ST. JOSEPH, Minn. – The College of Saint Benedict track and field and cross country programs were very well represented at the 2016 Ragnar Northwest Passage Relay.
Along with
Robin Balder-Lanoue – the head coach of both programs – who has been a member of the Baba Yaga relay team for 22 years, this year's team featured eight total CSB alumnae from 1991 to 2015. With the help of the former CSB runners, Baba Yaga finished in the top 10 overall and was the first all-women's team to cross the finish line at the 2016 race, which spanned across the Washington coast on July 22-23.
Along with Balder-Lanoue, a 1991 CSB grad, CSB Athletic Hall of Fame member Missy Petersen Trenz and Katie Vanselow Zuehlke – both 1998 grads – ran this year's relay, along with Sarah Omann and Erika Litschke Schramm, who both graduated in 2000. Gina Luke '13 and 2015 graduates
Manon Gammon-Deering and
Jenna O'Donnell also joined the relay in 2016.
The 12-woman team finished the 196-mile relay in 24:03.13, the ninth-best time in the 467-team field. Baba Yaga was also the first all-women's team to cross the finish line, and beat out the next-fastest women's team by more than 22 minutes. This marked the second straight year that Baba Yaga, which competed in the Women's Open Division, was the first women's team to cross the finish line. The group finished the Ragnar Relay in 22:48.33.6 in 2015, and beat out the next-fastest all-women's team by almost two hours.

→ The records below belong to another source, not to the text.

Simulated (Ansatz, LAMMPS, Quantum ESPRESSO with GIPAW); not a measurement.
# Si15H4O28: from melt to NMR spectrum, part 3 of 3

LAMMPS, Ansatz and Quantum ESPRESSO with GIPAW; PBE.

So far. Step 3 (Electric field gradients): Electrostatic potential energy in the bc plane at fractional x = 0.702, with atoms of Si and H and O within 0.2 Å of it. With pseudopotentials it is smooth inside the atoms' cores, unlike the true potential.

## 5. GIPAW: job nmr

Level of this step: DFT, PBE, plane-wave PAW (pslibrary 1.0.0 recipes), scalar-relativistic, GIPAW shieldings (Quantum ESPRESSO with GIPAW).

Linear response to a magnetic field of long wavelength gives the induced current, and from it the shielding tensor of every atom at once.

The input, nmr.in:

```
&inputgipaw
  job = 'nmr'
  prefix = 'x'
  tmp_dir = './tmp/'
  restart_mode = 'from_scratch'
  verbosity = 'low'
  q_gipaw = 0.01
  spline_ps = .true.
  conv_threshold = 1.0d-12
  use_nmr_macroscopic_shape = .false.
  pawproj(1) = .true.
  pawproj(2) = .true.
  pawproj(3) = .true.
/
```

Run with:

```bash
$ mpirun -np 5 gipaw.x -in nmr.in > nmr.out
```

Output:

During the Northwest Passage Relay – which starts near the Canadian border in Blaine, Wash., and heads south through the Cascade and Olympic mountain ranges and Puget Sound before ending on Whidbey Island – the 12 runners split up 36 legs of the course. Legs range in distance from three miles to just over 10 miles, and are ranked from easy to very hard.
This marks the second year Baba Yaga has competed in the Ragnar Relay. For the first 20 years of its existence, Baba Yaga ran the Hood to Coast Relay in Oregon. Balder-Lanoue and Baba Yaga won the Hood to Coast Relay outright in 2008.